So anyone who claims that we risked a second Great Depression if the Fed and the Treasury Department had not saved the Wall Street banks is saying that the politicians in Washington are too brain dead to figure out how to spend money even when the alternative is double-digit unemployment. Note that tax cuts count in this story too. So the second Great Depression argument is that the Democrats and Republicans could not possibly figure out a mix of tax cuts and spending that would provide a large boost of demand to the economy.

I will confess to not having a great deal of respect for most politicians, but I have seen many of them tie their shoes. I find it more than a bit far-fetched to claim that they would not ever (a second Great Depression implies years of double-digit unemployment, not just a short downturn) figure out that they need to agree to a package of tax cuts and spending to boost the economy.

Anyhow, this proposition is at the core of the second Great Depression claim, so if you don’t think that the members of Congress are complete morons, then you can’t believe the second Great Depression story. The point is important because in the fall of 2008 we had the option to clean out the Wall Street cesspool in one fell swoop by allowing the market to work its magic. Most, if not all, of the major Wall Street banks would be out of business.

We could have restarted the financial system along lines more suited to meet the needs of the productive economy. Of course if the second Great Depression was the alternative than the massive Wall Street bailout was the better option, but since the second Great Depression is simply a children’s story for gullible reporters, well, we got ripped off. We ensured that the Wall Street high rollers could keep their millions and billions — great use of public funds. (If you tell me we made a profit, I’ll give you a free arithmetic lesson.) 

Anyhow, let’s move on to Samuelson’s other point. He argues that the next time we face a financial crisis the Fed won’t be able to act because of the Dodd-Frank reforms:

“The treasury secretary must approve all nonbank loans, there can be no nonbank programs for a single borrower, collateral requirements are toughened and loans must be disclosed within a year. Some of these may be sensible alone; together, they create an obstacle course for crisis lending.”

Okay, lets go through these one by one. The treasury secretary must approve all nonbank loans. To humor Mr. Samuelson, let’s assume that a second Great Depression looms if the Fed doesn’t make a loan to major insurer (think AIG). Should we expect that our Treasury Secretary will be too dumb to recognize the importance of the loan? (Why are the Fed people so much smarter?)

There can no nonbank programs for a single borrower. This means that the Fed can’t set up special lending facilities like it did for AIG (also Citigroup and Bank of America). The Fed could of course offer loans that an otherwise bankrupt AIG could use. It would just have to offer the loans on the same term to other insurers. Since the other insurers would not be on the edge of bankruptcy, they would presumably not be interested in taking advantage of loans offered on punitive terms, but if they were, the Fed would have to give the the option. And the problem is?

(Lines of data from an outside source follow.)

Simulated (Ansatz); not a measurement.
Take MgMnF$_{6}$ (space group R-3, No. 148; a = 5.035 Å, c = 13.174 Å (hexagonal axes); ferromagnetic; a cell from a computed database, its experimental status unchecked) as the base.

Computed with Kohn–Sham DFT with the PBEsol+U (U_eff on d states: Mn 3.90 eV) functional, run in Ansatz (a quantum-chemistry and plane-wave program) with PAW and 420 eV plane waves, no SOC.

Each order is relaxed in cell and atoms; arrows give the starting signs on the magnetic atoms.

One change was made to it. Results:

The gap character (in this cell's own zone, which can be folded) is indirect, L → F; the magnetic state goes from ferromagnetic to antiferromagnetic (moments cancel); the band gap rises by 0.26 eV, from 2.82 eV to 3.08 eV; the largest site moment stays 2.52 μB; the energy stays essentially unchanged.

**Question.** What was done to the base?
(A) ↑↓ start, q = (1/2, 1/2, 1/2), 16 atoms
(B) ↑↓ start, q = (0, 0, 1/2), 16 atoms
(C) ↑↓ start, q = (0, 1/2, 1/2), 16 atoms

Collateral requirements would have to be tightened. Hmmm, suppose the Fed gave loans on bad collateral in the middle of a crisis, what would happen? I suppose that someone (who?) might be able to sue, and years later the Fed officials who made the call would get a harsh slap on the wrist. Alternatively, a congressional investigation could lead to the same result. Let’s see, a second Great Depression or the risk of slap on the wrist years down the road. That should be a tough call.

Finally, we have “loans must be disclosed within a year.” Imagine that, the public would get to know what happened with its money. I’m sure there is some way that this can be turned into a problem for those trying to fend off a second Great Depression, but offhand it’s hard to see why.

So the basic story is that the big Wall Street banks like to be able to do what they want and to have the Fed save their ass when they get themselves in trouble. And Robert Samuelson is unhappy that Dodd-Frank might make this a hair more difficult.